CommentaryIf I were Harry Reid’s speech writer
May 6, 2007 - 9:00 pm
The comment on American politics I hear most often lately, phrased as a question but actually an assertion, goes like this: “The Democrats are going to blow it, aren’t they?”
“It” seems to be a comprehensive reference encompassing the existing congressional majority and the prospective regaining of the White House in 2008.
Half the premise is that Hillary Clinton will win the Democratic presidential nomination but prove too polarizing to win the presidency. I assess that as possible, but not inevitable. It depends on the opponent and Florida, matters entirely too volatile for credible speculation at this time.
The other half is that the Democratic congressional leadership appears less than scintillating in terms of savvy message-delivery, not as much with Nancy Pelosi as with Harry Reid.
Reid seems neither to exude warmth nor exhibit galvanizing command.
Reid’s worst failing as yet was to declare the Iraq war “lost” already, and do so without establishing context. That had him practically begging President Bush to attack him as defeatist, and Bush, of course, obliged. Then the Nevadan declined to respond forcefully or much at all.
Here’s a short speech that Reid might have given.
“The president attacks me for declaring the war in Iraq lost already, saying this makes me defeatist and betrays our brave troops. That is an uncommonly serious personal accusation and one I deny with a level of vigor, even resentment, that I find challenging to express adequately.
“Let me begin by recalling that Mark Twain said we should be loyal to our country all the time and its political leadership when it deserves it. I concur. That is to say I am loyal to our great country all the time and it is that patriotism that won’t allow me to support the current failed political leadership.
“The tragic fact is that our great country loses a war already when its failed president starts that war without provocation and on bogus reasoning.
“Our great country loses a war already when its failed president responds to Osama bin Laden’s evil attack by invading a totally irrelevant third party to settle an old score or flex macho muscle.
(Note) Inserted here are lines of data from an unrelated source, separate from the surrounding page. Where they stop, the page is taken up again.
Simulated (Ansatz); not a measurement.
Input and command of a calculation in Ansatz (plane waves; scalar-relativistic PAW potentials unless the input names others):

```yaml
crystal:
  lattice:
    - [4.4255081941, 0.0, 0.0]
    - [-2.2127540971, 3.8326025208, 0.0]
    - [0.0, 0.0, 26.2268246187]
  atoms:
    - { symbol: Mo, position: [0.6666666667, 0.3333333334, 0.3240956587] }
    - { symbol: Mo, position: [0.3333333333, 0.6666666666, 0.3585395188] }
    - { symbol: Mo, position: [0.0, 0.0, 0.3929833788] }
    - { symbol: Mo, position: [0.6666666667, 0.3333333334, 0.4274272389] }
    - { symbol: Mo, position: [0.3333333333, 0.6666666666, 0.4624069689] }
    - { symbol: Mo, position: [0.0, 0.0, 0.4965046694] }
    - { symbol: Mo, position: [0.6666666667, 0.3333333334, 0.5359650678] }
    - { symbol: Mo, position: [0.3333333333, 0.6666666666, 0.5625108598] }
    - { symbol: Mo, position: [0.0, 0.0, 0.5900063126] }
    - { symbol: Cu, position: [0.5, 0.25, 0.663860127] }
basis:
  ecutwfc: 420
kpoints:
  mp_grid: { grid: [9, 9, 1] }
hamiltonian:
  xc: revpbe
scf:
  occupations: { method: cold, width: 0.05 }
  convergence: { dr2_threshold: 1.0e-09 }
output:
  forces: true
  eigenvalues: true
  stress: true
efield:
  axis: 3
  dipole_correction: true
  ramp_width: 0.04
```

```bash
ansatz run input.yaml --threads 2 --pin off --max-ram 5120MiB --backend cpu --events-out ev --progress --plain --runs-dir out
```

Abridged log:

“Our great county loses a war already when its failed president, costumed as the warrior that neither he nor his vice president ever was, preens ‘mission accomplished’ while its brave soldiers continue to face great peril — on his, not my, command.
“A war is lost already when America’s moral high ground has been eroded in the eyes of the world and when its political leadership has managed, somehow, to destabilize even further what already was, by far, the most dangerous region in the world.
“All I want to do is get our brave troops out of this quagmire wholly of this failed president’s making and put them hot on the trail of the man who leads the terrorists who intend to destroy our great country and glorious way of life.
“Our troops certainly didn’t lose this war in Iraq. If anyone in the world could stand up bravely and effectively to the powder keg that this failed president has fomented, it’s America’s brave and able soldiers. And it’s not lost if you’re scoring on points or by fatality count, or by any terms reflecting on our military, the very envy of the world. It’s lost solely by inadequate political foundation, ongoing political misjudgment and the absence of any real prospect for a firm and positive political resolution.
“The defeatist is the president who arrogantly and stubbornly compounds America’s losses at the expense of more lives, not the senator from the loyal opposition who makes the perfectly sane and reasonable observation that it’s time to cut those losses.”